No one likes to have debt collectors calling at all hours, constantly harassing you and sending intimidating letters. It is enough to run you crazy.

However, you do have several protections and techniques you can employ to deal with the problem.

There are guidelines that debt collectors must follow when trying to collect a debt.

These are outlined in the Fair Debt Collection Practices Act. For instance, they cannot call you before eight in the morning or after nine in the evening.

They also are not allowed to threaten wage garnishment in states where it is not legal to do so. Neither can they continue to call and harass you if you tell them to stop.

[For the full text, see: http://www.ftc.gov/os/statutes/fdcpa/fdcpact.htm#801]

Now that leaves you with a few options. You could just not take their calls. An answering machine is a great way to screen calls and most have caller ID function. Use these to filter calls or block them entirely.

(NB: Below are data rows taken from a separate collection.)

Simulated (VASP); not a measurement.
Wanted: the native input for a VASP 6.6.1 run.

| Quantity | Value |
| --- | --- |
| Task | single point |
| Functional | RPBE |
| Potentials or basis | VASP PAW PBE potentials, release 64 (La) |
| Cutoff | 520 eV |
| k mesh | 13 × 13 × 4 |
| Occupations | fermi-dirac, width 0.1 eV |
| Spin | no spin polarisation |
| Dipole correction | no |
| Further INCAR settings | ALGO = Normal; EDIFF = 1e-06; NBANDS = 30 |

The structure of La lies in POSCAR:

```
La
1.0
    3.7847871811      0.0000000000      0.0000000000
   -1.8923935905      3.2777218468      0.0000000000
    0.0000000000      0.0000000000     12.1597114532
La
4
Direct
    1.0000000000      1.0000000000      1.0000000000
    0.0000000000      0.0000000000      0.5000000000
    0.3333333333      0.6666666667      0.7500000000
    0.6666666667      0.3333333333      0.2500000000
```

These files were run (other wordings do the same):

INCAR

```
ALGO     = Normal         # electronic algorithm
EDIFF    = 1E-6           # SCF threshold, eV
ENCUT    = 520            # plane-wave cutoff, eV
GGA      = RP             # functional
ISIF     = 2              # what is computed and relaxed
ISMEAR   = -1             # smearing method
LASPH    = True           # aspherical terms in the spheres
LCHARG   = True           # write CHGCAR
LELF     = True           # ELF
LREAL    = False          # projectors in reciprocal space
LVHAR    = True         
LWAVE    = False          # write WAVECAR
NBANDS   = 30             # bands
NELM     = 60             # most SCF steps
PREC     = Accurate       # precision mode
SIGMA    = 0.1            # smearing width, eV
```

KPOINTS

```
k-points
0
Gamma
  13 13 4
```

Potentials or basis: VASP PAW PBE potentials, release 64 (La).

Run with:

Should you decide to answer the phone you may tell them not to call you again and by law, they can’t. That is if you have sent them a cease and desist letter. This is legal action and in some areas can be quite expensive so you might want to try something else first.

If there is any way possible, you should try to pay the debt if it is a legitimate one. You applied for the credit or loan and the creditor does deserve to be paid.

Nevertheless sometimes, times are hard and the funds are just not there, bringing this into the negotiations could get a reduced debt or interest.

Once you follow the commitment up with action, the harassing calls will cease.

Debt collectors are not ogres despite their attitudes, they are simply doing a job that they are paid to do. After you have made an agreement, they are off to the next debtor.

Keep a record of any phone calls made or received and make note of any agreements. Also, note if you have asked them to stop calling especially if it is at work. In some states, you can legally record the conversations, but you may have to notify the other party.

Most bill collectors will not say anything out of the way once they know they are being recorded. This recording or ledger of calls can be important if you have reached a reduced debt agreement.

As a general rule companies allow the collector to settle a debt for much less than you owe. Of course, they are often paid on commission and will try to stick to the original amount. They will however come down if you press the issue. Anyone knows a half of $500 is better than 100% of zilch.

Always press your debt collector not to make any further black marks on your credit report in your agreements. What is already there will have to stay, but you can protect future scores. In addition, insist that they report quickly any and all payments you make on your debt and change the amount owed.

As in anything anymore, get it in writing before you shell out more than a small assurity payment. You can send a small payment to show them you are serious about canceling this debt. Mail them too much money and they will have few reasons to honor the terms of your verbal agreement.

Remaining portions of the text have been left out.